Friday, December 15, 2017

Head and the Heart (Tradecraft)

Most of what I do running my business can be divided into head and heart activities, including managing inventory. I mention inventory because I'm thinking about my GAMA Trade Show presentation in March and it basically comes down to these two factors.

Head is running numbers, turn rate analysis, sales per square foot analysis and the like. If this hammer is the only tool in your toolbox, you can optimize your store out of existence. You can't run a store in your head, and if you could there would be one chain of stores in existence, all of commerce reduced to a mathematical formula. That's because there's heart.

When I say heart, it's not quite accurate, but it sounds good. Heart is really human psychology. Understanding human psychology is the second half of inventory management. And when I say "understanding," I mean vaguely having a feel. Your store has a perception in the mind of customers. That perception can be only vaguely influenced by marketing, because the heart can't be fooled that easily.

When a customer visits your store, their heart, their psychological view of your business, is imprinted upon them. Small things, like whether their butt was brushed in the aisles by a passing customer or whether the aroma was pleasing, can have a massive effect on their perception. Your store could be too small, so you make it bigger, but then it becomes too big and they wish it were smaller. It's so difficult that Americans don't even appreciate the winners of this game. They like underdogs and you are seriously screwed if you're perceived as being the bully, so everyone looks for someone they can punch at upwards. I can badmouth Amazon all day long, but I risk everything if I talk smack about that small shop across town.

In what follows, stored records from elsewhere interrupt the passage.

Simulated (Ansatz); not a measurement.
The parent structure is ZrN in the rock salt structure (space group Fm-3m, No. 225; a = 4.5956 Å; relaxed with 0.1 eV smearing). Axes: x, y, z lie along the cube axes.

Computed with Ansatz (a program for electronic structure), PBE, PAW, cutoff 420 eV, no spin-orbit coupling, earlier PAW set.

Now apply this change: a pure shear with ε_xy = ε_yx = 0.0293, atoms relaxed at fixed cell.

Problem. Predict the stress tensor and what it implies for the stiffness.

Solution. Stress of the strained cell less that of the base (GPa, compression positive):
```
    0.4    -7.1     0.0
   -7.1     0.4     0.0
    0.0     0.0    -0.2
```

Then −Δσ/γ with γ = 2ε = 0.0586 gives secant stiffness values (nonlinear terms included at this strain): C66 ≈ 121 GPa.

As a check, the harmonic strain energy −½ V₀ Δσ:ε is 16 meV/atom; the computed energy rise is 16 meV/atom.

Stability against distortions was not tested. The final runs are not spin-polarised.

When it comes to the heart and managing inventory, we work with concepts like "top of mind," as in when people think of their game, what business is at the top? This top of mind often has little to do with the head job of running numbers. For example, we have the product pyramid, in which 20% of dice make up 80% of sales, but if you drop the bottom 80%, sales plummet to insignificant numbers. You've lost top of mind. So you carry all the dice. But there is no product pyramid in board games or card sleeves, mostly, sometimes, often. I mean is there? Obtaining "top of mind" is not something you can quantify, so your mind topping may vary. You'll have to adjust constantly, and there is your job security.

So which product lines are about top of mind and which are about running the numbers? There is no right answer and I could come up with a philosophy in my store that doesn't work with another store I own across town. My guess is a master retailer sees with both their head and their heart all the time. They see through the eyes of the customer and grock what's important and what's not, what numbers can be crunched and when to let out slack for the sake of perception, an attempt to speak to the heart.